Economic and workforce developers along Florida’s Space Coast are feverishly working to stay out in front of the impending closure of the Kennedy Space Center’s shuttle program. When the program ends — which is expected to happen later this year — more than 7,000 space workers will lose their jobs.
Florida Today has a fantastic article on the work taking place in advance of the mass layoffs. The two main figures in the story are Ed Morrison and Linda Fowler (who we featured recently in this Q&A). EMSI worked extensively with both in the Milwaukee project mentioned throughout the article.
It’s a similar story in Milwaukee, where the team led a series of workshops over a roughly two-year period following layoffs at several large auto and other manufacturing plants.
Morrison and Fowler helped leaders refocus their attention on the emerging freshwater technology industry and form a cluster of water-technology companies, said Michael Mortell, coordinator of southeast Wisconsin’s Regional Workforce Alliance.
Rood with Brevard Workforce said a collaborative approach is just what the Space Coast needs. “Many non-profits have been talking about what’s happening with the slowdown of the work at the space center . . .(in) sort of a circular action, but I haven’t seen any plans or action items,” Rood said.

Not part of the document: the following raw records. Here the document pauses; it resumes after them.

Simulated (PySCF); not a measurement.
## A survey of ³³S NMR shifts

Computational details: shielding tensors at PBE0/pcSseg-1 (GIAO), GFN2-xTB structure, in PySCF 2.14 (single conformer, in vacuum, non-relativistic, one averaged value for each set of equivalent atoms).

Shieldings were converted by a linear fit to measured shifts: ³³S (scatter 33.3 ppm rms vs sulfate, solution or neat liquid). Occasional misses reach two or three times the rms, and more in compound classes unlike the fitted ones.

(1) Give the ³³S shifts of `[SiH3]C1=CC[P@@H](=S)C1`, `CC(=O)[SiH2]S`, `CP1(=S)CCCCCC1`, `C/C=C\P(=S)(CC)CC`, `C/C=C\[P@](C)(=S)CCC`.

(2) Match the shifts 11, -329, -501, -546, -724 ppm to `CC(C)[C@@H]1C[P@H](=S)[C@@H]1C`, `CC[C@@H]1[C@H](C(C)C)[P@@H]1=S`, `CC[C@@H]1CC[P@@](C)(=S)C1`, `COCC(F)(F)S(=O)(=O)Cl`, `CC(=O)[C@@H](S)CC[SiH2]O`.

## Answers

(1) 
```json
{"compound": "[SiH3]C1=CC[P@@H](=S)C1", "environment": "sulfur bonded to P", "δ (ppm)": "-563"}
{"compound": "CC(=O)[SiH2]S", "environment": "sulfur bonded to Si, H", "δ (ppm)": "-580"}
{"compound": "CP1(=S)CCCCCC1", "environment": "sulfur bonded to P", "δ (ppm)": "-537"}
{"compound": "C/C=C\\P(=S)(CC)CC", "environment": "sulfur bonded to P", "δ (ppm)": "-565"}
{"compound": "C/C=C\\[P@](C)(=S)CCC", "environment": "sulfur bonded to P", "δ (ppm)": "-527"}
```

“We have an EOC (Emergency Operations Center) for when a hurricane hits and the EOC has a plan of action,” Rood said. “Well, I liken the slowdown at the space center to an economic hurricane. What is our plan of action? Who is tasked to do what?”
Meanwhile, Ed has a post on his website about the Florida situation in which he discusses how the traditional workforce development system is not “geared for the deep transformations taking place in our economy today.” The Space Coast, no doubt, will be in need of a major transformation.